Creepy Castle by John S. Goodall. Out of print but if you can track one down you’re in luck. All six of my kids have loved this book to pieces. No! Not to pieces, fortunately! It’s got flaps inside, each spread flipping to become a new picture. An almost wordless book, which means the kids and I get to narrate the adventure as the two hero mice make their way through a seemingly deserted castle. There’s a sinister fellow hiding in the bushes; he locks them in a scary room with a dragon guarding the stairs, but they climb out the window and splash into the moat. My littles especially like the moment when the villain gets his comeuppance at the end. I can’t count how many dozens of times I have read this little book. They never seem to get tired of it.
Another book back in circulation these days is Dinosaur Vs. Bedtime. (Sniffle: two-year-old Huck in that post.)
Meanwhile, I’m making my way through the leeeeennnngggggthy list of Cybils YA nominees and will have some to recommend in a post coming soonish.
Borreguita and the Coyote, Creepy Castle, Herve Tullet, John S. Goodall, Mix It Up, Petra Mathers, Picture Book Spotlight, picture books, play dough recipe, Rillabooks, Verna Aardema
Here’s a book I thought I’d blogged about before, but it seems I only mentioned it briefly.

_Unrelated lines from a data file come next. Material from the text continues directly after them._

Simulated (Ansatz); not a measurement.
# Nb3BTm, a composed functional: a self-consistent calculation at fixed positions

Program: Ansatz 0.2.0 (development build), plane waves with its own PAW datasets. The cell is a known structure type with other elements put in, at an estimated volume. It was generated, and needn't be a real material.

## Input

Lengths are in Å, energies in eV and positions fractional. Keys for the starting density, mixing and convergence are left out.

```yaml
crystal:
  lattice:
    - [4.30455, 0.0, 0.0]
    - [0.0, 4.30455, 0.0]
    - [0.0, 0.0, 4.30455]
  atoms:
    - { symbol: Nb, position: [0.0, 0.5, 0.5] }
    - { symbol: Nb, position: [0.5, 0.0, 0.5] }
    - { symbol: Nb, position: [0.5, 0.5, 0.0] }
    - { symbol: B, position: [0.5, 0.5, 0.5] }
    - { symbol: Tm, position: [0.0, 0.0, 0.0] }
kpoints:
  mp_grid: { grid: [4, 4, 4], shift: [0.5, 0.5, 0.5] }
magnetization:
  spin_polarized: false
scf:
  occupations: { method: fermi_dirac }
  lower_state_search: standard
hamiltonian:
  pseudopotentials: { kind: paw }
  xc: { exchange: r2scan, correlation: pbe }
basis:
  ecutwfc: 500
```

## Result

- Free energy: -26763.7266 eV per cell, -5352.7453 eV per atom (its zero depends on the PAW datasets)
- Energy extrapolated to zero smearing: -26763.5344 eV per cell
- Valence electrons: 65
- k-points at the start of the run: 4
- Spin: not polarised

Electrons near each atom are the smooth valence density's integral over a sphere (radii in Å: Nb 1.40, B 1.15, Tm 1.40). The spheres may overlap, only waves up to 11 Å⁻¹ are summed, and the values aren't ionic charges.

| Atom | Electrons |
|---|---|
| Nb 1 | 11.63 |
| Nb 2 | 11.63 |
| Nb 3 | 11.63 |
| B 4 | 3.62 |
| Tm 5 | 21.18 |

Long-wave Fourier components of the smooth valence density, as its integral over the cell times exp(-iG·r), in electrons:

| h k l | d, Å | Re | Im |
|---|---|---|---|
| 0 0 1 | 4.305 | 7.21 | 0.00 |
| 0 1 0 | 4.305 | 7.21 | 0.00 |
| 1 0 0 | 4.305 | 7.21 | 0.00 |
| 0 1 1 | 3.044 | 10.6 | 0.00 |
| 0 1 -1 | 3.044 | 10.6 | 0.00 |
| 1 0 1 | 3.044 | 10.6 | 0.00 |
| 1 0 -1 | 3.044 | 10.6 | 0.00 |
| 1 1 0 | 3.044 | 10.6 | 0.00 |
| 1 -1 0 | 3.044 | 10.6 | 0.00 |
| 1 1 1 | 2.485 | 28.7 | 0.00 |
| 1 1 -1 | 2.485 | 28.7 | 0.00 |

by Pat Zietlow Miller, illustrated by Anne Wilsdorf.
We first read this absolute gem of a picture book last year during the CYBILs. Fell so utterly in love with it—the lot of us—that a library copy wouldn’t do; we had to have our own. Huck and Rilla were overjoyed when I pulled it out this morning. Sophie’s instant bond with a butternut squash is utterly believable, and not just because Huck formed a similar attachment once upon a time. “Bernice” becomes Sophie’s best friend and closest confidant, all through a bright and beautiful autumn. But as winter approaches, Bernice begins to get a bit squishy about the edges. Sophie’s parents make gentle attempts to convince Sophie it’s time to let her friend go, but since their suggestions involve treating the squash like, you know, a squash, Sophie’s having none of it. Her own solution is sweet and heartwarming, and it makes my kids sigh that contented sigh that means everything has come out exactly right.
It is Wednesday, isn’t it? I’m off kilter somehow.
Every now and then one of my littles will shout “ELIZABETH!”—I would say ‘for no apparent reason,’ because it’s always a non sequitur, but there is a reason and it’s very apparent: what they mean is “I want to read My Name Is Elizabeth!“ Elizabeth doesn’t like being called Lizzie, Liz, Beth, or Betsy, and although my two youngest children have short names that don’t lend themselves to nicknaming, they wholly sympathize with Elizabeth’s plight, and approve of her insistence on proper nomenclature.
(They also approve—heartily—of the exception she makes for her little brother.)
Whenever this book is rediscovered, I seem to be called upon to read it several times a day for a week or so. This has been one of those weeks. I’m not complaining.
Just finished e. lockhart’s We Were Liars. Utterly unsettling. I mean that in a good way. More on it later.
And a heads-up for you.
I got an email from FutureLearn about this upcoming course—Literature of the English Country House—and I honest-to-God squealed.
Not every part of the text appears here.